I'm not aware of any such license and this response is speculation, but I would think you could simply publish the work with an attached proviso which explains the conditions of use. Maybe make a parallel with the end user license agreements (EULAs) that typically accompany software downloads.

Mac H.
12-11-2009, 12:06 AM
I'm looking at writing a film script which I don't expect any payment for. I'm hoping that film schools and the like will find it a great film script to use. ...
Is there any standard licenses out there being used in the film community which gives the public most of the features of public domain copyright but retains attribution provisions.Absolutely - the Creative Commons licenses are exactly for this.

In particular, the 'Attribution' license: http://creativecommons.org/licenses/by/3.0/

To quote:

This license lets others distribute, remix, tweak, and build upon your work, even commercially, as long as they credit you for the original creation. This is the most accommodating of licenses offered, in terms of what others can do with your works licensed under Attribution.

It is actually aimed cultural artworks - contrary to popular belief, the Creative Commons foundation doesn't actually recommend using Creative Commons for source code licenses - they recommend using GNU instead !

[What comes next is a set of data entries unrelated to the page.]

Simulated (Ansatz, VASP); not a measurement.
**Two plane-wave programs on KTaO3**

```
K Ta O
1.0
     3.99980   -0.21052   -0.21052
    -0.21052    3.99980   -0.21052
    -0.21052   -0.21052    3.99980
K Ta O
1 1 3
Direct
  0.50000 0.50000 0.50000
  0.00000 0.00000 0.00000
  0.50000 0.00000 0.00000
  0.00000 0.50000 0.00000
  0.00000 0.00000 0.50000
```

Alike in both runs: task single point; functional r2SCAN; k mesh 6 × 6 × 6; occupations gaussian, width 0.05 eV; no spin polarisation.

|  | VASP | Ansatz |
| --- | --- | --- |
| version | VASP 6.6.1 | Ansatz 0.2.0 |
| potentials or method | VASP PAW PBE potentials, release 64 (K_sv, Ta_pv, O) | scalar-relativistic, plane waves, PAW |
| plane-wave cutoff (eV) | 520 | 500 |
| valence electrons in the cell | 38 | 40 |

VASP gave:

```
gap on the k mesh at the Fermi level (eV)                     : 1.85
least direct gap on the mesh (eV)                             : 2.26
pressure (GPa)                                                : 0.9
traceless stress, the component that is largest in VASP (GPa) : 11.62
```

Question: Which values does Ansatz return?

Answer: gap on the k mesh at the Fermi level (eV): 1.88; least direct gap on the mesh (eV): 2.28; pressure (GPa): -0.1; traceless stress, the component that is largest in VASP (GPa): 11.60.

The link has details of the full license - but you can simply say:

This work is licensed under the Creative Commons Attribution 3.0 Unported License. To view a copy of this license, visit http://creativecommons.org/licenses/by/3.0/ or send a letter to Creative Commons, 171 Second Street, Suite 300, San Francisco, California, 94105, USA.


Since you are in Australia, you might want to use the previous revision of the license - V2.5. That's because it has a version tweaked for the curiosities of Aussie law. They've released an easy-to-read draft of V3.0 but it hasn't been finalized yet.

See http://creativecommons.org/licenses/by/2.5/au/ for details.

Mac

Ozvalue
12-14-2009, 09:59 AM
Absolutely - the Creative Commons licenses are exactly for this.

In particular, the 'Attribution' license: http://creativecommons.org/licenses/by/3.0/

Mac

Thank you Mac H. It was exactly what I was looking for. I had seen this some time ago but when I wanted it, I couldn't find it. I was searching in all the wrong places as I was still thinking about software licenses.

By the way, do you see anything wrong with using this as a 'donationware' license? That is give it a Creative Commons Attribution license but ask that they give an appropriate donation to the author should it be commercially successful.

I would like to get comments on this.

Mac H.
12-14-2009, 11:36 PM
Thank you Mac H. It was exactly what I was looking for. I had seen this some time ago but when I wanted it, I couldn't find it. I was searching in all the wrong places as I was still thinking about software licenses.

By the way, do you see anything wrong with using this as a 'donationware' license? That is give it a Creative Commons Attribution license but ask that they give an appropriate donation to the author should it be commercially successful.

I would like to get comments on this.If you 'ask' that they give a 'donation' then it fundamentally isn't part of the license.

A license is what MUST be done. Sure - ask, but it isn't part of the license agreement. It is simply a note that "A donation of $2 would be appreciated if you feel like it. It isn't essential though".

It might be a good thing for you to work out in your mind what is a likely outcome for the project. It seems that it would be the kind of thing that could be useful for someone teaching a film course. eg: Take one scene from this and do it in noir style, sitcom style, rom-com style etc as an experiment.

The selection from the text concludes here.